Bill Statistics

The Middle Class Position

The middle class supports.

How They Voted

53% with middle class
45% against middle class
2% did not vote
Pie Chart

Grades

Grade C
Senate

The Senate receives a grade of C for its support of the middle class on this piece of legislation.

56 Senators voted for the middle-class position; 42 voted against.

Grade C
House

The House receives a grade of C for its support of the middle class on this piece of legislation.

225 Representatives voted for the middle-class position; 199 voted against.

H.R. 2831

Lilly Ledbetter Fair Pay Act of 2007

Introduced:
06.22.2007 [House]
Senate: Yea-56, Nay-42
House: Yea-225, Nay-199
Failed a procedural vote in the Senate which required a 60-vote supermajority: 04.23.08
The Legislation: 

The Lilly Ledbetter Fair Pay Act amends the Civil Rights Act of 1964 and other anti-discrimination laws to clarify at which points in time discriminatory actions qualify as an “unlawful employment practice.” According to the legislation, unlawful conduct occurs when: “(1) a discriminatory compensation decision or other practice is adopted; (2) an individual becomes subject to the decision or practice; or (3) an individual is affected by application of the decision or practice, including each time compensation is paid.” The law further states that individuals may receive back pay as compensation for discrimination that occurred up to two years preceding the filing of a charge.

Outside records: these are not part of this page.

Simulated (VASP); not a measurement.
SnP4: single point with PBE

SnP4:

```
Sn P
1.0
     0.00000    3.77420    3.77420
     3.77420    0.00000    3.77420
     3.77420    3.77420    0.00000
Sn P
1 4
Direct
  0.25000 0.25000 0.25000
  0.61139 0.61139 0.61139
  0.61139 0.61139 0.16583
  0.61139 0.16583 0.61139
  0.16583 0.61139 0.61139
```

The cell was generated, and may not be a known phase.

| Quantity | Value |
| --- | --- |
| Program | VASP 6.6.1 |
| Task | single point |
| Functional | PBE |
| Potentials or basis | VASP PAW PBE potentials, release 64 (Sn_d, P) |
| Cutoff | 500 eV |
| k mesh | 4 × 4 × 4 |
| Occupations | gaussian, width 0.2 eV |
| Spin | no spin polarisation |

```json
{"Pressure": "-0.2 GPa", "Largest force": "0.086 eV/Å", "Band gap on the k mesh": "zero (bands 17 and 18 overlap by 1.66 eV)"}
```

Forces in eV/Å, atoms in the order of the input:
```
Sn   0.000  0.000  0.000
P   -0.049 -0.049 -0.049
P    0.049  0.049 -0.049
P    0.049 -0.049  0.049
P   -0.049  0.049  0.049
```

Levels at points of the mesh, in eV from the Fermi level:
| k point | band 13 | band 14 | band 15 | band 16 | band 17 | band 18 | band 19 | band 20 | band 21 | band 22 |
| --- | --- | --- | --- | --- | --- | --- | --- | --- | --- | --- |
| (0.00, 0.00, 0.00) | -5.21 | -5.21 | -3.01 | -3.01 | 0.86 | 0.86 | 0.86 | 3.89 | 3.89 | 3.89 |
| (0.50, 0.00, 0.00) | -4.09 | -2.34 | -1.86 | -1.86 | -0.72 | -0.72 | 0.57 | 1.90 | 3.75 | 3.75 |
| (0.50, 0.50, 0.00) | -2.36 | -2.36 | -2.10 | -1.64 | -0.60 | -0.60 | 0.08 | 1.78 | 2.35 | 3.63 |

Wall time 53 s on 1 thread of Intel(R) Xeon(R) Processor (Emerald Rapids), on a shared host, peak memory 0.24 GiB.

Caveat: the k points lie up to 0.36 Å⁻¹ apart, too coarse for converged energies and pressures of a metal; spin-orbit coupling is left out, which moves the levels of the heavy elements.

The Middle-Class Position: 

The Middle Class Supports. Current and aspiring middle-class Americans need the protection of strong anti-discrimination laws to ensure that they are treated fairly by employers. But the mere existence of these laws is not sufficient: the practical ability to enforce them in a meaningful way is crucial. By clarifying a technicality in employment discrimination law, the Lilly Ledbetter Fair Pay Act deters discriminatory practices in the workplace and ensures that when discrimination does occur, wronged employees can receive fair compensation.

This legislation clarifies that employment discrimination law should be interpreted the way courts have traditionally understood it – until the Supreme Court ruled in favor of a more restrictive interpretation in the 2007 Ledbetter V. Goodyear Tire & Rubber Co. decision. In this case, the Court ruled that plaintiff Lilly Ledbetter was not eligible for compensation despite years of being paid far less than her male peers and even some male subordinates. According the Court, unlawful discrimination had occurred only when her employer first set the discriminatory pay rate, even though Ledbetter had no way of knowing about it until years later. Under this ruling, since Ledbetter’s employer was able to conceal the discrimination for years and she did not find out about the discrimination until it was too late to file a complaint (within 180 days of the first discriminatory paycheck, according to the Court), she had no legal recourse. By reaffirming that a fresh discrimination offense occurs each time an individual is impacted by a discriminatory practice, including each paycheck that includes unfair compensation, this legislation effectively reverses the Supreme Court’s harmful decision and ensures that people subjected to discrimination in the future will continue to have effective recourse to the law.

From the Experts: 

“Under the Court’s decision, the discrimination Ledbetter proved is not redressable under Title VII. Each and every pay decision she did not immediately challenge wiped the slate clean. Consideration may not be given to the cumulative effect of a series of decisions that, together, set her pay well below that of every male area manager. Knowingly carrying past pay discrimination forward must be treated as lawful conduct. Ledbetter may not be compensated for the lower pay she was in fact receiving when she complained to the EEOC…The Court’s approbation of these consequences is totally at odds with the robust protection against workplace discrimination Congress intended Title VII to secure… Once again, the ball is in Congress’ court.” –Supreme Court Justice Ruth Bader Ginsburg, dissenting opinion in Ledbetter V. Goodyear Tire & Rubber Co. (May 29, 2007)

“This legislation reflects the reality of the American workplace, that most of us just don’t know our coworkers’ salaries relative to our own. In fact, many employers prohibit workers from discussing their salaries, making it that much more difficult to uncover wage discrimination. Employers who pay their workers unequally should not be allowed a ‘get out of jail free’ card because they’re able to keep the decision to discriminate secret for more than 180 days. The ACLU applauds the House of Representatives for its support of this legislation.”-Caroline Fredrickson, Director, the American Civil Liberties Union Washington Legislative Office (July 31, 2007)

Beyond this Bill: 

The effective right to sue an employer is vital for combating discrimination – especially since the fear of lawsuits can deter discriminatory conduct from occurring in the first place. But the courts are a last resort, not the primary means of regulatory enforcement. In order for middle-class Americans to live and work unencumbered by bias, the Department of Labor must more vigorously enforce anti-discrimination law.